Mon, 13 Sep 1999

Low prices give India's rulers an election high

By Hari Ramachandran

NEW DELHI (Reuters): India's rulers are riding a wave of election good fortunes this year, helped by heavy commodity imports and full granaries that are keeping a lid on ballot- sensitive prices.

The forces of nature can take credit for bumper crops, but Prime Minister Atal Behari Vajpayee's Bharatiya Janata Party (BJP) has pursued policies designed to help make sure inflation does not get out of hand.

The BJP, which looks set to return at the head of a new coalition after the ongoing elections, learnt the perils of inflation the hard way in 1998, just a few months into its short tenure.

The price of onions, a staple of the Indian diet, skyrocketed before provincial elections. The BJP lost power in two key states and was hammered by the opposition Congress party in a third.

But opinion polls predict victory for the BJP-led National Democratic Alliance in the general elections now underway. Voting began recently and continues in stages through early October.

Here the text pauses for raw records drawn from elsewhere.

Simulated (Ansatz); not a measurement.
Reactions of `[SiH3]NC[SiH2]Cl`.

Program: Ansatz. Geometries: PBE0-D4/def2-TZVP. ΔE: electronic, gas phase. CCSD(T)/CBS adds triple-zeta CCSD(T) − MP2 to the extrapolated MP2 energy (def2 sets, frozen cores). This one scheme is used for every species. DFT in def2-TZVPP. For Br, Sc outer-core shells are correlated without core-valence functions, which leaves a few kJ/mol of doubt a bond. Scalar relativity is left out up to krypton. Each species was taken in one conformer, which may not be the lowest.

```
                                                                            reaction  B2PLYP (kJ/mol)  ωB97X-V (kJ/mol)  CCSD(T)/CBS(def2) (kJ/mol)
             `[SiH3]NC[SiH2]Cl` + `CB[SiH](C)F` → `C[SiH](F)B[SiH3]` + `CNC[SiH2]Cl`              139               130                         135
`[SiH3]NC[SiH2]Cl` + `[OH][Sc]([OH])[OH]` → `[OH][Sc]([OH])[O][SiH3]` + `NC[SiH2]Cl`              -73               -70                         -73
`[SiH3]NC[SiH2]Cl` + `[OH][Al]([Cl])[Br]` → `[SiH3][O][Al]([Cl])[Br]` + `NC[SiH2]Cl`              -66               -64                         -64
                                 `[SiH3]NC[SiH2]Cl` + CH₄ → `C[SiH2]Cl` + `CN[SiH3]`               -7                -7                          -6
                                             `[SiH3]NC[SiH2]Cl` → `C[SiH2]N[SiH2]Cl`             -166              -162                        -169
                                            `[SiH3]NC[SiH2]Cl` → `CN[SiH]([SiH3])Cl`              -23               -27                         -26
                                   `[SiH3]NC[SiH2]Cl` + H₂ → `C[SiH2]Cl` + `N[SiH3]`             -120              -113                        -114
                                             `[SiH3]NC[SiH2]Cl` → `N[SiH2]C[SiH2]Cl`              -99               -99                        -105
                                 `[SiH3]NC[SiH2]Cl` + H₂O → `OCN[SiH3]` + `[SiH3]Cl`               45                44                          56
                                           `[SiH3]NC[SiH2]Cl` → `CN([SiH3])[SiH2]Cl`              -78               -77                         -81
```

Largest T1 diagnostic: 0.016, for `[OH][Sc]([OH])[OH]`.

Analysts say the electoral effects of a military gain in Kashmir, where India fought off infiltrators this year, are being compounded by economic benefits aimed at poor voters in a nation where a third of nearly one billion people do not enjoy basic food and shelter.

"Mentally, this fragile coalition was always ready for another round of elections and that meant that the consumer had to be kept happy with sufficient supplies and reasonable prices," said G. Chandrasekhar, Commodities Editor of Business Line newspaper.

Prime Minister Vajpayee's coalition liberalized sugar imports despite a bumper domestic harvest of sugarcane, boosted government wheat stocks, and resisted demands to raise edible oil import duties, with an eye firmly on elections.

The BJP -- whose coalition fell in April after an ally withdrew key support but which has stayed on running a caretaker government pending the elections -- also sustained wheat imports by private traders.

"It is possibly a case of once bitten twice shy...over US$30 billion (in) foreign exchange reserves provided a cushion for the government to pursue a liberal import policy," Chandrasekhar said.

India's grains output in 1998/1999 (July-June) totaled 203.5 million tonnes, the country's highest so far, up sharply from 192.4 million tonnes in 1997/1998.

Inflation-adjusted farm sector growth touched 7.6 percent in fiscal 1998/1999 (April-March), a huge reversal from the previous year's negative one percent which resulted from a fall in output.

Inflation and food prices, a sensitive item in elections for the past five decades, have become a non-issue in the current elections.

"Given huge stocks, sugar prices under control and edible oil imports flooding the market, housewives are happy," said Ashok Gulati, professor at the Institute of Economic Growth.

The year-on-year wholesale-price based benchmark inflation rate was 1.67 percent in the week ended Aug. 21, compared with the year-ago rate of 8.39 percent. On July 24, inflation had dipped to 1.19 percent, marking a 20-year low.

An emergent industrial recovery has ridden on the back of low farm prices which have driven consumer demand. Year-on-year industrial growth in the April-June quarter was 5.6 percent, up from 4.5 percent in the year-ago period.

But the low-inflation honeymoon may not last long.

Congress leader and former Finance Minister Manmohan Singh said last Thursday he could see inflation stoked by a rise in domestic oil prices in line with the hardening world trend.